Rotating a 3rd person camera toward a target

Question

I have a 3rd person camera that doesn't look directly at the player but somewhere in front of him.

When the user enter shooting mode, I want the camera to turn around the player to face the target.

In the image above. "O" is the player (Origin), "L" is the lookat, "C" is the camera position and "T" is the target. I want to rotate the lookat line C->L so that it passes by T (C'->L'->T') around the Origin ("O").

Basically I need to find the angle alpha that I put in red in the picture.

I store my camera position in a structure like such :

struct CameraTarget {
     Quaternion absoluteRotation;
     Vec3 absolutePosition;
     Vec3 cameraOffset;
     Vec3 lookatOffset;
     float FOV;
}

So if I could find the angle I'm looking for I could do something like :

cam->absoluteRotation = cam->absoluteRotation * alpha;

To get the player to always look at the target.

If the lookat was passing by the Origin I could simply do

Vec3 origDir = cam->lookAtOffset - cam->absolutePosition;
origDir.normalize();
Vec3 newDir = cam->target - cam->absolutePosition;
newDir.normalize();
Quaternion q(origDir, newDir); // from->to
cam->absoluteRotation = cam->absoluteRotation * q;

However in the diagram above this doesn't quite work since the rotation is offset from the Origin.

Answer 1

Answering to myself if it helps someone else one day :

SFDKT has the right idea about projecting the target point into the current camera look direction.

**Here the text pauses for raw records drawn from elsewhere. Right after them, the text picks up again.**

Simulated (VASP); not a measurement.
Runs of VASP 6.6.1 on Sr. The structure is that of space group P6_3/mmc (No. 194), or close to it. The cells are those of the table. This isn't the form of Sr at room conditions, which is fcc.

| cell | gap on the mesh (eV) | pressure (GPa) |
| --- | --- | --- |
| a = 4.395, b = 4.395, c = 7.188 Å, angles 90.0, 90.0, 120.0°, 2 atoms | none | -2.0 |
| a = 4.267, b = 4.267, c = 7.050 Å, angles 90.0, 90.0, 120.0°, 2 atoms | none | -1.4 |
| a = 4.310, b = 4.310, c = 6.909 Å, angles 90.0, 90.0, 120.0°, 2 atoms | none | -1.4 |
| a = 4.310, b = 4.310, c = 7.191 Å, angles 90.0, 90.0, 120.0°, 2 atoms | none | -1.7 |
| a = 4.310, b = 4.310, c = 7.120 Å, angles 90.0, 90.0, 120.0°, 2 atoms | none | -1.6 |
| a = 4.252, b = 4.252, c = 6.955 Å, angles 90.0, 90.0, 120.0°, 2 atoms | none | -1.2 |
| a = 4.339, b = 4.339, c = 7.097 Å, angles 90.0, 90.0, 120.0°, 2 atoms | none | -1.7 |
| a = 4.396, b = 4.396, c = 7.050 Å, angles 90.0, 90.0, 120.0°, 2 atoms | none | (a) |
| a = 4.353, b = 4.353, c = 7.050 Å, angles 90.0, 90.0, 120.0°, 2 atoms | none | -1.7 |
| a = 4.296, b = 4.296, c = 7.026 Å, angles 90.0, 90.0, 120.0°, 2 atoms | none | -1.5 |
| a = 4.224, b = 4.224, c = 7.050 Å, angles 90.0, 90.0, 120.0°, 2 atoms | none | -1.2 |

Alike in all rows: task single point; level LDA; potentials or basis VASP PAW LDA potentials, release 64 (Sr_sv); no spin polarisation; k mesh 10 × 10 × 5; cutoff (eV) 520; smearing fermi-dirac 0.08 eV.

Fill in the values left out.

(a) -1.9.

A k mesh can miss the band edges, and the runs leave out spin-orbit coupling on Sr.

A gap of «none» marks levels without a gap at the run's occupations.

However, my biggest problem was finding this point P. Turned out that a bit of trigonometry managed to solve it.

Considering the triangle formed by the three points CPO :

1. Since I know the lengths LO, OC and CL I can calculate the angle at C.

2. Now I know the angle C and the length of OC and PO. Using the law of sines you can find the angle at O. (I found this website very useful for finding the missing angles)

3. Then I can find the last missing angle P and use again the law of Sines to find the length CP.

4. Take the look direction posC + normalized(CL) * lengthCP gives me the position of P.

5. Once I have P I can calculate the shortest rotation between OP and OT which gives me the quaternion I need to rotate my camera.

I did have a bit of trouble with unwanted roll in 3D but I just solved the problem with Z = 0 then calculated the missing pitch rotation to keep the camera's up vector straight.

Answer 2

this picture adds the symmetry needed to solve the question easier.

Just project L along the vector CL so that |P-O|=|T-O|.

Now it's obviously just two identical triangles (CPO and C'TO) rotated by your desired angle. I.E. ang(OT)-ang(OP)

C' and L' are both the same as C and L after rotating, about O, by the same amount.